Sunday, December 14, 2014

Debbie Moose celebrates tasty traditions in ‘Southern Holidays’

Debbie Moose, author of 'Southern Holidays,' a new volume in the Savor the South series from the University of North Carolina Press, will be the guest speaker at the 7pm Wednesday meeting of Culinary Historians of Piedmont North Carolina (CHOPNC) at Flyleaf Books in Chapel Hill. The gathering also will be a holiday potluck, so feel free to bring your favorite seasonal snack.

Debbie Moose remembers leaving a plate of cookies for Santa at her childhood home in Winston-Salem. Since her mother wasn’t much of a cook, they were usually store bought and set out with a tall glass of milk.

“My dad would hover around the corner say, ‘I’d rather have bourbon,’” quips Moose, author of the new Southern Holidays cookbook from UNC Press.  

One year, her mother surprised them both by announcing she would bake wafer-thin Moravian cookies from a recipe she’d seen in the newspaper.

“My mother dragged a rolling pin out of the back of a cabinet somewhere. I didn’t know she had one,” Moose says dryly. “Those are not easy cookies. The more you work with the dough, the worse it gets. My mother said things. It’s the one and only time I saw her make cookies.”

Moose does not include a recipe for Moravian cookies in Southern Holidays, but she does acknowledge her Triad community’s impact on her holiday thinking with a classic Moravian sugar cake. As challenging as the cookies are for a novice baker, the cakes are a breeze; plus one batch yields three cakes.

“Mine is a little different. I wanted it to be thicker and more cakelike, and I use a ton more cinnamon,” says Moose, who has several tucked in her freezer to share with neighbors and take to parties. “It’s great for if you get invited somewhere at the last minute.”

Moose covers a full-year range of traditional religious observances and all-American July 4th, as well as such distinctly Southern occasions as Mardi Gras (brandy milk punch and coconut king cake), the Texas emancipation celebration of Juneteenth (smoky red rice) and – perhaps her favorite – March Madness.

Debbie Moose
“Elaine Maisner, my editor, agreed with me. We were of sisterly mind on that,” says Moose, who welcomes likeminded friends with Smokin’ Mary cocktails for round-ball parties at the Raleigh home she shares with her husband, whose own childhood inspired some of the Jewish recipes in the book. Moose’s Chipotle Brisket is standard Hanukkah fare; her kicked-up Cajun matzo balls will make their annual appearance during Passover.

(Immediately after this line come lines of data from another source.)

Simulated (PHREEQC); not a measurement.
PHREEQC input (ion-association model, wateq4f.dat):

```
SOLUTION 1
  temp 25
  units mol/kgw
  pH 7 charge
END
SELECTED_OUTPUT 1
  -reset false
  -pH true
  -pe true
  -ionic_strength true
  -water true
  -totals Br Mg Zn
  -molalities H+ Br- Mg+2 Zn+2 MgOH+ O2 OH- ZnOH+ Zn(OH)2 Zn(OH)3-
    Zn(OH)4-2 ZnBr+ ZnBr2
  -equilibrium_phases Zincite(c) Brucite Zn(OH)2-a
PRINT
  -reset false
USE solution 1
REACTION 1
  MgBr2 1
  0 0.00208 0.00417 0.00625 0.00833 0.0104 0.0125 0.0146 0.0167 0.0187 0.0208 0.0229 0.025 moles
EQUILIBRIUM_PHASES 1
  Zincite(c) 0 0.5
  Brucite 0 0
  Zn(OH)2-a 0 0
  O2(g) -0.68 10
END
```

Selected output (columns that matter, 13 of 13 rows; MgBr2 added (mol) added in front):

“It’s a small book, so really it’s just a snapshot of how we celebrate in the South,” explains Moose, who also wrote Buttermilk. “There are so many food festivals, and a lot of them are in the summer. I tried to pick ones that reflect cultural and historical things, like the Blessing of the Fleet. Any coastal community has a blessing of the fleet celebration when the fishing season starts. I chose to focus on the Gulf Coast because so many of the fishermen are Vietnamese.”

Tucked into the spring chapter, the section includes Vietnamese spring rolls and a seafood gumbo with oysters, crabmeat and shrimp. Other featured festivals leave a reader pining for peaches, Greek chicken from Raleigh’s Holy Trinity Greek Orthodox Church and creamy cheese blintzes from Savannah’s Shalom Y’All food fest.

This week, Moose will be turning her attention to Hanukkah, which begins at sunset on Tuesday. In part, the holiday commemorates the occasion where a single day’s supply of oil miraculously burned for eight nights.

“It’s a lot of fried stuff. Who doesn’t like that?” Moose says. “I have a recipe for sweet potato latkes, which I really love. I kept trying to make them grease-free until my husband point out that the oil is what it’s all about.”

Moravian Sugar Cake
Reprinted with permission of UNC Press from 'Southern Holidays,' a Savor the South Cookbook by Debbie Moose.

Winston-Salem, North Carolina, has a Moravian community that goes back to the 1700s, when members of the church founded Old Salem. Moravian breads, which come from the German baking tradition, are wonderful, and this sweet yeasted coffee cake was a holiday favorite of mine growing up.  Today, I follow the lead of my neighbor, Cathy Hedburg, who bakes and freezes sugar cakes in disposable foil pans for Christmas gifts. They’re great for breakfast on Christmas Day.

Makes 3 sugar cakes

For the cake
2 (¼-ounce) packages active dry yeast
2/3 cup plain, unseasoned mashed potatoes (see NOTE below)
1 stick unsalted butter, at room temperature
¼ cup vegetable shortening
1 cup sugar
2 teaspoons salt
2 large eggs, slightly beaten
3½ to 4 cups flour

For the topping
¾ cup brown sugar
3 teaspoons cinnamon
1 stick unsalted butter, melted and slightly cooled

Preheat oven to 375 degrees. Butter three 9-inch cake pans.

In a small bowl, dissolve the yeast in ½ cup warm water. Set aside until it foams, about 10 minutes.

In the bowl of the stand mixer, combine the mashed potatoes, 1 cup hot tap water, and the butter, shortening, sugar and salt. Mix on low until the ingredients look like watery scrambled eggs. Stir in the eggs and dissolved yeast. Gradually stir in the flour until the dough resembles heavy but not too dry muffin batter. Cover bowl with a lint-free tea towel and let the dough rise in a warm place until doubled in size, about 1½ hours.

Punch down the dough, then divide it evenly among the three prepared pans. Cover the pans with your trusty tea towel and let the dough in each pan rise in a warm place until it reaches the top of the pan, about 30 minutes.

Prepare the topping by stirring the brown sugar, cinnamon and melted butter until combined.

Use your thumb to make indentations all over the top of the dough in each pan, about 1 inch apart. Push all the way down to the bottom of the pan. Drizzle the topping evenly over the three cakes.

Bake for 15-20 minutes or longer until light brown. Serve warm or cool completely, place in airtight plastic freezer bags, and freeze.

NOTE: If using leftover mashed potatoes, be sure they contain no butter, milk or salt. You can use instant mashed potatoes, but be sure to buy the unseasoned variety.